If you live in Portland and enjoy weed, you're in luck: We're currently experiencing a massive statewide cannabis surplus. Prices are falling, and there's no bottom in sight.
It's estimated that Oregon now produces three times more cannabis than its regulated adult-use market consumes in a given year. And the bubble only inflates as more and more speculative cash goes online. Presently, the Oregon Liquor Control Commission has issued 912 producer licenses, while an additional 1,107 await approval.
This means more grow operations will be launching amid an already flooded market—one best characterized by desperate and yet-to-profit farms competing with other desperate and yet-to-profit farms, and by growers slashing wholesale rates to the bone and sacrificing margins to meet bare operational costs.
According to a recent report in Marijuana Business Daily, wholesale prices for raw, extract materials—post-harvest trim, B-grade buds and other lesser-quality flowers, the kind of stuff that's commonly used to make the concentrates that fill inexpensive, disposable vape cartridges—have fallen to as low as $50 a pound.
This means that not only will flower prices bottom out in the coming months and years, but we'll probably see dramatic price reductions on concentrates and edibles as the oversupply is transmuted into more shelf-stable products.

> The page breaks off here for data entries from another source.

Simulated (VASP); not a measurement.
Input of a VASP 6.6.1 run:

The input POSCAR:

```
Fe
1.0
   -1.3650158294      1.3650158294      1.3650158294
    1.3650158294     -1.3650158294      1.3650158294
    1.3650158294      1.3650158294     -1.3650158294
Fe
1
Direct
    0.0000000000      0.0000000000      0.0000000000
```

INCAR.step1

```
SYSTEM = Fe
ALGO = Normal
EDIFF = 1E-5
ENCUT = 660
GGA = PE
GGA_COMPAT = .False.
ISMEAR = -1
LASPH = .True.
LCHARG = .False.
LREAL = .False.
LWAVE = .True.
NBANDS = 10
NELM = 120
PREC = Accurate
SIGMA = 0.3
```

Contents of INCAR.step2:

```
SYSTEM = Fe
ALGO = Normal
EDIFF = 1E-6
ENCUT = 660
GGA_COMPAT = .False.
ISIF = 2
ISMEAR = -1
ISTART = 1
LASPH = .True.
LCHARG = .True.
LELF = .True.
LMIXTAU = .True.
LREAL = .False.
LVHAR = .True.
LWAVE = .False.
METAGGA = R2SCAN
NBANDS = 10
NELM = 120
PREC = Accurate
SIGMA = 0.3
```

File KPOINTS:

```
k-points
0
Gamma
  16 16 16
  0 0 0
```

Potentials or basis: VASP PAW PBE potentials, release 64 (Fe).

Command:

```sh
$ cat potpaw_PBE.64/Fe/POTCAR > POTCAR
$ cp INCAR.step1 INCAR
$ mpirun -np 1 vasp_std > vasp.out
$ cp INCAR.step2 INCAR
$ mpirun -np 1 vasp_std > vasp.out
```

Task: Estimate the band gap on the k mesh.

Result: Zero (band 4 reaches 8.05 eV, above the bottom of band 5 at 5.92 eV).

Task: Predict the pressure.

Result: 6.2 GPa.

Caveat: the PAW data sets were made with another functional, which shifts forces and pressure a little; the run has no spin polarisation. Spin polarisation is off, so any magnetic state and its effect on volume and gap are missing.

To be clear, though, we're not applauding the current state of the industry—a lot of people stand to lose a lot of money—but one person's flaming investment is another person's smoke, smoke that consumers will be enjoying for unprecedented low prices until the market levels out.
And as state lawmakers grapple with how to best address the oversupply—reducing canopy sizes, capping the number of producer licenses the OLCC may award, establishing regulatory mechanisms for interstate cannabis trade, etc.—there's no telling when that leveling out might happen.